Jul 25, 2020

Head

Saw Head (thanks, Lea!)  It was a vehicle for the band The Mokees scheduled to run after their TV show was cancelled.  The Monkees would start disintegrating the following year, so this film was created at a point where the point was being lost, the bits were getting stale, and everyone was starting to wonder why they were doing this anymore.  How appropriate for this film!

The film purposefully makes no sense.  The Monkees had been regarded as an artificial, insincere, corporate product, the plastic imitation of the Beatles.  They didn't write their own songs or select their own wardrobe (“That’s not even Michael Nesmith’s real hat.”)  Here, they lean hard into the artificiality and pointlessness of the film, indicting themselves and the short, indifferent attention span of modern America in the process.

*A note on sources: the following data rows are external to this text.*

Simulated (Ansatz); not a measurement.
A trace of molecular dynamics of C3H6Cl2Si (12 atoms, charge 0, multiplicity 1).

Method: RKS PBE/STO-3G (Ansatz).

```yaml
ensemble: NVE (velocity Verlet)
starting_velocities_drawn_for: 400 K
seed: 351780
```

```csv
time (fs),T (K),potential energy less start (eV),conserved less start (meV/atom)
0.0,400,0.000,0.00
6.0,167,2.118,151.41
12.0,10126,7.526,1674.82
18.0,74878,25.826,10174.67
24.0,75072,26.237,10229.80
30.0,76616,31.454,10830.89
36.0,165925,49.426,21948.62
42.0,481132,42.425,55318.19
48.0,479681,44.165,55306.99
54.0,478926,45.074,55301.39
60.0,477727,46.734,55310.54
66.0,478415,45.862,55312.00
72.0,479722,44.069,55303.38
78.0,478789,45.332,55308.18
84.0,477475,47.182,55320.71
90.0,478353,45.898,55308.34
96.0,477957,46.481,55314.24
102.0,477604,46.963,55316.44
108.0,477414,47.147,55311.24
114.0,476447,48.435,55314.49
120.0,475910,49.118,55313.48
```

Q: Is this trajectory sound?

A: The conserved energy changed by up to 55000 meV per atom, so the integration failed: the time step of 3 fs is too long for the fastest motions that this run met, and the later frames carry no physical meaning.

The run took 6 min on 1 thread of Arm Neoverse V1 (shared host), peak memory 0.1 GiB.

I didn't have to decode this either.  They tip their hand basically at the opening of the film, with a chant-y song, gleefully announcing "Hey hey we are the monkees, you know we like to please, a manufactured image, with no philosophies."  They sing this after footage plays of someone idly flipping TV channels, seeing the horrors of the Vietnam war juxtaposed with the comforts of a campy Bela Lugosi film.  Their only point is that they have no point.  No point is not needed.  There are too many points jostling for our attention right now, man, who can make sense of it all?

So the film is very surreal.  There's moments of genuine delight (such as when a giant Victor Mature pops up over the horizon) but a lot more proto-70s unfocused angst (at one point, they rant against birthday parties.  Whatever...)  I think at the time (late 60s) there was kind of a rebellion against insincerity going on.  People wanted something "real" by which they meant raw, unprocessed, unfiltered, just speak what's on your mind!  Most people however don't have a lot to say that is very interesting so they quickly descend into petty complaints.  They used drugs to unlock their subconscious but drug trips are not always that interesting, you know.

Anyway, anyway, anyway, this film is nuts.  It makes no sense and this sort of wears after a while.  I took a long break at the one hour mark myself.  It's a movie you should see with other people.  It made me think entertaining thoughts about late 60s counter-culture, but I think that might be more me than the movie.  I dunno.